Seismic shift in Mars Hill leadership as three more pastors step down
US megachurch Mars Hill is facing further scrutiny as its leadership continues to unravel amid heightened controversy.
Dustin Kensrue, formerly Mars Hill Church Director of Worship, resigned on Monday – marking him as the fourth signatory of this letter to have either stepped down or been removed from ministry.
According to Patheos blogger Warren Throckmorton, who has long detailed the Mars Hill controversy online, Gary Shavey and Adam Ramsey, both pastors at Mars Hill Bellevue have also resigned.
Mark Dunford, pastor of Mars Hill Portland, was reportedly removed from his job on 27 August.
Kensrue has now written a second letter to members and elders of the church explaining his decision, which he linked on Twitter on Wednesday.
Mars Hill elders and members, here is a link to my explanation of my resignation from staff and eldership. https://t.co/3Xm8Mn37M1
— Dustin Kensrue (@dustinkensrue) September 3, 2014
In this letter, he explains his conviction that his resignation "is the most helpful and loving thing I can do for you [his congregation]".

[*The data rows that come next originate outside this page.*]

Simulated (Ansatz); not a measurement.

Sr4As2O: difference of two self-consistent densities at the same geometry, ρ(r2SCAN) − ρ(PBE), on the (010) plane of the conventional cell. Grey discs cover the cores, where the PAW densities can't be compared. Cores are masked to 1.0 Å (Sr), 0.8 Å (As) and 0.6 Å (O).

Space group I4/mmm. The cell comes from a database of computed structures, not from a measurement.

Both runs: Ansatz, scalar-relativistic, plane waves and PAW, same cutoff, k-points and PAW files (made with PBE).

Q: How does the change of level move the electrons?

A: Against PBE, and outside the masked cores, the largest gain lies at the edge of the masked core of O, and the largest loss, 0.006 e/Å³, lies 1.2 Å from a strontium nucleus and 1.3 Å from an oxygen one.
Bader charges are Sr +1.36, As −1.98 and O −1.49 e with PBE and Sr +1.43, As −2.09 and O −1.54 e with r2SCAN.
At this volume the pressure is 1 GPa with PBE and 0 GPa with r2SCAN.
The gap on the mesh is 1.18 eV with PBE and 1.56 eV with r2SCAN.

According to Kensrue, after the letter urging lead pastor Mark Driscoll to step down was received by the upper echelons of the Mars Hill leadership team, he was left with few choices regarding his next steps.
"My options were to essentially do nothing and keep my mouth closed, to keep pressing internally until they were forced to fire me, or to resign," he writes.
"While the nine signers of the letter that was leaked last week have been met with gratefulness and an outpouring of prayer from the people of Mars Hill, internally we have been dismissed and defamed as "immature" among other epithets.
"We have been blamed for creating problems that we did not create, but rather only exposed. It seems that most everyone is able to see what is actually going on except for those who need to repent and take responsibility for this creating the problems we are facing."
Kensrue once again calls for greater transparency within Mars Hill, and for greater freedom for church leaders outside the Full Council of Elders to express their concerns.
He condemns the "unhealthy, fear-driven, self-protective leadership culture" that Driscoll's leadership has perpetuated, and the "man-made hierarchies" that underpin the church's structure.
"If Mars Hill is to survive even another six months it needs to be a place of radical repentance: repentance of pride, deception, domineering attitudes, lazy and self-serving hermeneutics, and a slew of other sins," Kensrue concludes his letter.
"If you are going to stay, I pray that you would be bold yet loving in your confrontation of these sins and your demand for repentance, because the church of Christ deserves nothing less."